Getting the most out of the Belt and Road

Sultan Ahmed Bin Sulayam
Sultan Ahmed Bin Sulayam, DP World group chairman, said adequate financing will be necessary for the Belt and Road Initiative to succeed

Hong Kong-listed and headquartered China Merchants Group revealed how to make the best of China’s Belt and Road initiative at a plenary session held at this year’s Asian Logistics and Maritime Conference.

Vice chairman of China Merchants Group, Zhao Huxiang told a packed hall that by being involved in ports, toll roads, shipping, logistics, zone development, real estate and offshore engineering and trade, the company was in a perfect position to take advantage of the wide range of opportunities that were opening up as a result of Belt and Road.

“Unlike in China where the ports are already well developed, ports along the Belt and Road are not,” he said. Mr Zhao said that the company would invest in coastal ports and then add industrial parks and bonded areas. In the last of a third step plan, China Merchants property division would step in to develop the surrounding areas of the ports to establish new port cities.

“We are already investing in a number of ports along the Belt and Road, where the port city concept will be implemented,” he said.

China Merchants intends to invest in at least 10 overseas ports in Russia, Southeast Asia and West Africa. At the same time the recently acquired Sinotrans will connect China Merchants’ ports by rail across Asia and Europe.

DP World’s group chairman, Sultan Ahmed Bin Sulayam, speaking on the same panel, also saw great opportunities on the horizon deriving from Belt and Road, but was concerned that without sufficient funding the project may fall short.

“We believe in China’s One Belt One Road initiative and see huge potential in it, but it is essential that there is a focus on funding, collaboration between nations and innovation for it to be truly successful,” he said.

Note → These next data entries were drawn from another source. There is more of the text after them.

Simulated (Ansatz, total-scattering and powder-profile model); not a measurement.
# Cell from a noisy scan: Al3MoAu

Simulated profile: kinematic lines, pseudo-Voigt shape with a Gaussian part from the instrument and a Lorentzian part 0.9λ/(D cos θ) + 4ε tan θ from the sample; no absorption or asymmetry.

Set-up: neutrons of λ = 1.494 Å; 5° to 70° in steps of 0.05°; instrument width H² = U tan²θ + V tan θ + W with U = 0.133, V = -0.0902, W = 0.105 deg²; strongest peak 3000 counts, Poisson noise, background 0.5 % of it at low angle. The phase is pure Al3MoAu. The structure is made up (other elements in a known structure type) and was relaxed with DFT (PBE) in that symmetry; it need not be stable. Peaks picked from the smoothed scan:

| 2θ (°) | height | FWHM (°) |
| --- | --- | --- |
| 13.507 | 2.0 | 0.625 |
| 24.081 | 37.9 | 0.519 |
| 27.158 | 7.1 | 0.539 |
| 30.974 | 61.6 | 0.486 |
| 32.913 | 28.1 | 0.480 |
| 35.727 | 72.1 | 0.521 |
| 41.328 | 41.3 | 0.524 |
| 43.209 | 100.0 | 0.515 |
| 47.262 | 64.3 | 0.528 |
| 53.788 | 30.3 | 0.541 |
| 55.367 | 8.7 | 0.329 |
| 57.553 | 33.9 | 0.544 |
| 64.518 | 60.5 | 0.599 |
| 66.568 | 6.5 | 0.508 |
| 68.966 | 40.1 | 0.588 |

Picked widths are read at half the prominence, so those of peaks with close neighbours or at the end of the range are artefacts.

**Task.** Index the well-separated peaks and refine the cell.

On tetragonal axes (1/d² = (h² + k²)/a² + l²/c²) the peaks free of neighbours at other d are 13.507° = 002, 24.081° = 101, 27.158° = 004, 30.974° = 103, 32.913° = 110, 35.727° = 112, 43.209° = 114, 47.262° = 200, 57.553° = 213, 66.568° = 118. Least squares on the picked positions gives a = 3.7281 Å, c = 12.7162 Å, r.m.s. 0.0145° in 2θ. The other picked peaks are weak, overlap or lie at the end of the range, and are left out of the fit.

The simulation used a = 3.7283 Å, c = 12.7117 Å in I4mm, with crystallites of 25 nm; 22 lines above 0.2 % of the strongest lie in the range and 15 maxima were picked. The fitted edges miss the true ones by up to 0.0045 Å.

“The resources required to develop OBOR are vast, with estimates between $2trn and $3trn per year. While government backed financial institutions have been created, there is a need to address the gap between public and private funding.

“At the same time, collaboration is key to harmonise customs processes, develop multimodal connectivity and remove complexities from the global supply chain with policies and procedures that promote cross-border trade and investment.”